In addition to talking to churches in Colombia about their outreach to migrants for our October issue, global staff writer Sophia Lee visited El Paso, Texas, and Ciudad Juárez, Mexico, to learn how one man wants to teach Americans the history of their southern border for our November cover story, “The Crossing.”
Readers resonated with the topic and the location. Several people reflected on their time in El Paso spent learning about its unique culture and beauty. T. D. Proffitt of Santa Ana, California, offered further reading suggestions (The Mexican Border Cities by Daniel D. Arreola and James R. Curtis, and his own Tijuana: The History of a Mexican Metropolis).
People were also still talking about Lee’s Colombia story, “The Landless.” Aaron Lincoln of Gloucester, England, said he likes to read CT stories like this one with an online map at hand to make “an otherwise distant place or foreign people instantly more local.” And Cheryl Berto of Delta, British Columbia, declared, “If the blessing of God is a life of ease and prosperity, then we have missed the plot. This article is an excellent help for us in getting back on track with what kingdom living means.”
Alexandra Mellen Conversations editor
Trump-Era Controversies Had a Measurable Effect on Church Attendance
Not surprising given that in a lot of American churches, Dems weren’t made to feel welcome after Trump’s election.
@johnegibson (X/Twitter)
You may want to look up the definition of “correlation is not causation” before asserting something like this. Blaming Trump is easy. The church looking at itself as the source of millennial decline is probably harder.
@ClaytonArnall (X/Twitter)
The Black Church Models a Different Conversation About ‘Gender Roles’
I was really excited to hear more about what is being modeled differently, but this article was nothing about that. It was all about complementarian versus egalitarian without the terms.
@nad_mills (Instagram)
Thank you @ct_mag for continually highlighting the whole Body. More, please!
@drnaimalett (Instagram)
Our Divided Age Needs More Talk of Enemies
I believe we need far greater clarity on what it means to be a Christian—what it means to be in covenant with God through Jesus Christ, driven by a worshiping heart to a relationship of believing loyalty and intimate communication. Then we will see clearly what the counterfeit is.
Doug Michalak (Facebook)
Blessed Are the Thrifty?
Susan Mettes’s article arrived two days before my scheduled financial review. I read it twice, underlining points that reflected my beliefs about the gospel’s truths regarding wealth and reconsidering beliefs I have held for decades. While I too have no one-fits-all answers, Mettes clarified so many points regarding generosity, thrift, and simple living. When I go for my appointment, I will be prepared with a clearer head considering the spiritual meaning of these financial issues and decisions needed.

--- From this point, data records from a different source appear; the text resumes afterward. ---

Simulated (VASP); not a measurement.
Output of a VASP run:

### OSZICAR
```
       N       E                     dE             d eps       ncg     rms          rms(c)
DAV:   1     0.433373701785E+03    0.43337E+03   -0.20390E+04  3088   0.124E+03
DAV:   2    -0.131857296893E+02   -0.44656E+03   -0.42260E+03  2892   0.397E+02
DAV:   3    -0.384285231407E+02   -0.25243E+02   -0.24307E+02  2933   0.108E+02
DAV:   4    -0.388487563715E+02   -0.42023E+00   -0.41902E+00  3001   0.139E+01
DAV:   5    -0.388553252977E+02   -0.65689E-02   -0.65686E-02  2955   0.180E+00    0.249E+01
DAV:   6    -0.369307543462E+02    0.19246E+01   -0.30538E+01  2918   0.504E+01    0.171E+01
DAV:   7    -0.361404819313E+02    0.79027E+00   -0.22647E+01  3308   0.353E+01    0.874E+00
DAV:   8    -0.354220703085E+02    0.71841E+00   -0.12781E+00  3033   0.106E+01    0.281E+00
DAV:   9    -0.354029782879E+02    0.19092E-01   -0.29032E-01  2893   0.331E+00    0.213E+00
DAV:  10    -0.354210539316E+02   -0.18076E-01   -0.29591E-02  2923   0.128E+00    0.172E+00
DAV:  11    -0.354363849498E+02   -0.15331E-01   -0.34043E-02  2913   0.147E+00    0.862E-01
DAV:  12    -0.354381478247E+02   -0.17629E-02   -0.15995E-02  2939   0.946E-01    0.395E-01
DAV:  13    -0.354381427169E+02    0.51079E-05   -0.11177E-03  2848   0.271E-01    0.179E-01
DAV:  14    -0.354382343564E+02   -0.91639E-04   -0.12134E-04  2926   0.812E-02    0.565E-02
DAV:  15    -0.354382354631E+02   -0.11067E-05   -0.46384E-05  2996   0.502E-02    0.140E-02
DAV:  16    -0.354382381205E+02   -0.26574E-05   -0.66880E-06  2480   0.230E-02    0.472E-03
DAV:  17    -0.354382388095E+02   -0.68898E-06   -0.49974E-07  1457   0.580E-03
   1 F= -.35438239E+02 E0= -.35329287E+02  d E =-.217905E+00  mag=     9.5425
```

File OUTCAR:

Lloyd Kaufman, Des Moines, IA
I Stumbled in the Steps of the Good Samaritan
When you serve those in need, you don’t become Christ to them; they become Christ to you.
Ben Kucenski (Facebook)
Jesus did not call the Samaritan “good.” In fact the word good is not used in the parable, which is about what it means to be a neighbor.
@gdavidritchie (X/Twitter)
There was no “good Samaritan” in Jesus’ day—at least not to his hearers. To that crowd, the only “good” Samaritan was a dead Samaritan. The point of the story is not that he did the right thing, but that the wrong person did the right thing. In our Western evangelical culture, when we are good, we see ourselves as the good Samaritan, and this blinds us to the goodness of God in “the other.”
Bob Gadd Maple Ridge, British Columbia
Behind the Scenes
While I was working on “The Crossing,” some American Christians told me about their disappointment with their fellow citizens’ attitude toward migrants. People in other countries seem more welcoming, they said.
A couple weeks later, I flew to Colombia. In Medellín, I met an Uber driver who asked what a Korean American woman was doing alone in Colombia. I told him I was reporting on the migration crisis, and his face soured. “These migrants,” he complained, “are uncivilized. They’ve come to contaminate our beautiful city.” When I later told him I grew up with Chinese people, his expression twisted again.
The instinct to fear and distrust the stranger is human nature, in El Paso or Medellín. This complicates the work of peacemaking at the US-Mexico border and the ministry of a church at the Venezuela-Colombia border. Yet in these places I also witnessed the purest form of human nature—the image of God.
I too tend to get cynical about people—that seems to come with being a journalist. But my work at CT has been healing my cynicism as I report on God’s people doing kingdom work—shining the glory of what’s both here and yet to come.